When Detroit went bankrupt five years ago, the city was “using credit cards to pay credit cards,” in the words of former City Councilwoman Sheila Cockrel, who participated in a panel Wednesday that marked the anniversary of the filing of the $18-billion Chapter 9 case.
The bankruptcy’s true beginnings were in the 1950s, when a decades-long mass exodus of residents from Detroit began, the former councilwoman said. And while the city’s finances are more stable now, there's substantial work left to be done, said Cockrel, now the executive director of the nonprofit CitizenDetroit.
“We need to be very clear about A, the fragility of the city’s economy, and B, there are fundamental structural divisions in the city that have not yet been addressed.”
‘No Roadmap’ For Municipal Bankruptcy
Detroit eliminated $7.2 billion in debt in bankruptcy court, John Naglick, the city’s chief deputy CFO, said at the discussion, which was organized by DBusiness magazine and presented by the accounting firm Plante Moran.
The largest sacrifice came from retirees, Naglick said: $3.8 billion of the debt reduction came from post-employment benefit liabilities, $1.7 billion came from pension cuts and $1.3 billion came from haircuts to city debt.

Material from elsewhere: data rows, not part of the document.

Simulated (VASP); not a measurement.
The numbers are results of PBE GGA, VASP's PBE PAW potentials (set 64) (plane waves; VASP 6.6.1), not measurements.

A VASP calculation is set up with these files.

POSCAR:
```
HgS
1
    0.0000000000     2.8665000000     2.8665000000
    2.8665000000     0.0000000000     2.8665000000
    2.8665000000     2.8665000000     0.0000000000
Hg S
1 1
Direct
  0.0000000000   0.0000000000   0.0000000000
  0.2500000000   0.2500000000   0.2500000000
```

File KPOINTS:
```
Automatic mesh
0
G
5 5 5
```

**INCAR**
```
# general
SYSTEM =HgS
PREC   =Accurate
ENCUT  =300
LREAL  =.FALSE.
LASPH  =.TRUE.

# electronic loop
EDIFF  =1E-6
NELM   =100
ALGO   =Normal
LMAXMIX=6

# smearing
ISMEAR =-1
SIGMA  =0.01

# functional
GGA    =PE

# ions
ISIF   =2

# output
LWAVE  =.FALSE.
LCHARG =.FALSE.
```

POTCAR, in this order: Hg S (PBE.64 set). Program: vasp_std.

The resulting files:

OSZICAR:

“There are still 30,000 retirees that are counting on getting paid those reduced benefits for the rest of their lives,” Naglick said. “Being on those pension boards is a big responsibility.”
The crux of the bankruptcy case was the “Grand Bargain,” in which $816 million was donated by foundations, the Detroit Institute of Arts and the state to lift the funding level of the city’s pensions. The deal prevented the sale of DIA art and lessened the impact on retirees.
Plunkett Cooney attorney Doug Bernstein, left, consultant Pat O'Keefe, Detroit Chief Deputy CFO John Naglick and Citizen Detroit Executive Director Sheila Cockrel discuss the city's bankruptcy on Wednesday at the Gem Theatre. Photo by Dustin Blitchok.
Pat O’Keefe, founder and CEO of the consulting firm O’Keefe, said his criticism of the Detroit bankruptcy is that it missed an opportunity to structurally fix the city’s property tax base and capitalize on 88,000 city-owned vacant parcels.
"The city's survival is going to depend on tax base. Plain and simple. The inability at this juncture to develop that is going to slow [it] down."
Doug Bernstein, a bankruptcy attorney at the firm Plunkett Cooney, said municipal defaults are so rare that he’d never read Chapter 9 of the bankruptcy code after three decades in practice until Detroit's filing.
“It’s not taught,” Bernstein said. “The problem for anyone involved in a municipal bankruptcy is there’s no roadmap.”
Two Detroits
George Orzech, a retired Detroit Fire Department battalion chief who serves on the city’s Police and Fire Retirement System board, was in the audience for Wednesday’s discussion at the Gem Theatre.
When asked if he felt the city’s bankruptcy — which ended after 17 months on Dec. 10, 2014 — was an equitable settlement, Orzech shook his head.
“How do you equate art with people’s health and people’s lives?” Orzech said, referring to the city-owned Detroit Institute of Arts pieces that were at stake.
Cockrel ended the panel on a cautiously optimistic note, name-checking Ford Motor Company F’s purchase of the landmark Michigan Central Station and downtown development while pointing out that poverty, crime and lack of opportunity continue to permeate many neighborhoods.
“The renaissance story is fabulous. I think Ford’s move here is an iconic move for the city and for them. There’s a chance here to be able to create a new paradigm for bringing back a city that has been in decline,” Cockrel said.
“It’s gonna require dealing with the reality that there are two Detroits. We can paper over it if we want, but there are two Detroits.”